Hard Superconductivity of a Soft Metal in the Quantum Regime

TL;DR

This paper demonstrates that quantum confinement in a soft metal enables the stabilization of superconductivity in ultra-thin, nanoscale geometries, showing robust supercurrents and vortex trapping, with potential for nanoscale superconducting applications.

Contribution

It introduces a method to achieve stable superconductivity in ultra-thin, quantum-confined soft metal structures, revealing their robustness and vortex trapping capabilities.

Findings

Superconductivity persists in millimeter-wide, atomic-layer-thick soft metal structures.

Supercurrents reach up to 10% of the depairing current density.

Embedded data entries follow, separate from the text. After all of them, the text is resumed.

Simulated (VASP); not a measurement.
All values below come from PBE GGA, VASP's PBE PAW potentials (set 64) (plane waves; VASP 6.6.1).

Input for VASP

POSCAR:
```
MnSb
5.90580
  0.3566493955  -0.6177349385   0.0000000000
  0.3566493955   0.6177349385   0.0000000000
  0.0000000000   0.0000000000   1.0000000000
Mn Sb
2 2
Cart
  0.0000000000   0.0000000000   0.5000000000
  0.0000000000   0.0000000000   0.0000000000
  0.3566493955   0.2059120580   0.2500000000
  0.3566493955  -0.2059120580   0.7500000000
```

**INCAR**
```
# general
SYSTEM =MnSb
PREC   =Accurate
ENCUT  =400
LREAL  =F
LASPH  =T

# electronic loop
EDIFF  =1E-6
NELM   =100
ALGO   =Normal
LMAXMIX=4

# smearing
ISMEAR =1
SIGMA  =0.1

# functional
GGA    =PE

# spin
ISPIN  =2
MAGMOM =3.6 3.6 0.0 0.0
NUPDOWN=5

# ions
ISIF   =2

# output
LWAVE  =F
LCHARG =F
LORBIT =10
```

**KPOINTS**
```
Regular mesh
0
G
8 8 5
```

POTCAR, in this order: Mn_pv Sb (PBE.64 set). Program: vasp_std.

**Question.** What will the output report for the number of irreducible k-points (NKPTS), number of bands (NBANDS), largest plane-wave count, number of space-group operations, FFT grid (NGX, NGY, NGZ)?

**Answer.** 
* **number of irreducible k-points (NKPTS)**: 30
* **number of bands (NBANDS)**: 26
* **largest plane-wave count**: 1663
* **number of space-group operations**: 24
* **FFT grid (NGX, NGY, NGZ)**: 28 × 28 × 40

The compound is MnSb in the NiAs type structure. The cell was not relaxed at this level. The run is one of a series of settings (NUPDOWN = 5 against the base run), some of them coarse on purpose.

Quantum trapping of vortices contributes to the extreme hardness of the critical state.

Abstract

Superconductivity is inevitably suppressed in reduced dimensionality. Questions of how thin superconducting wires or films can be before they lose their superconducting properties have important technological ramifications and go to the heart of understanding coherence and robustness of the superconducting state in quantum-confined geometries. Here, we exploit quantum confinement of itinerant electrons in a soft metal to stabilize superconductors with lateral dimensions of the order of a few millimeters and vertical dimensions of only a few atomic layers. These extremely thin superconductors show no indication of defect- or fluctuation-driven suppression of superconductivity and sustain supercurrents of up to 10% of the depairing current density. The extreme hardness of the critical state is attributed to quantum trapping of vortices. This study paints a conceptually appealing, elegant picture of a model nanoscale superconductor with calculable critical state properties. It indicates the intriguing possibility of exploiting robust superconductivity at the nanoscale.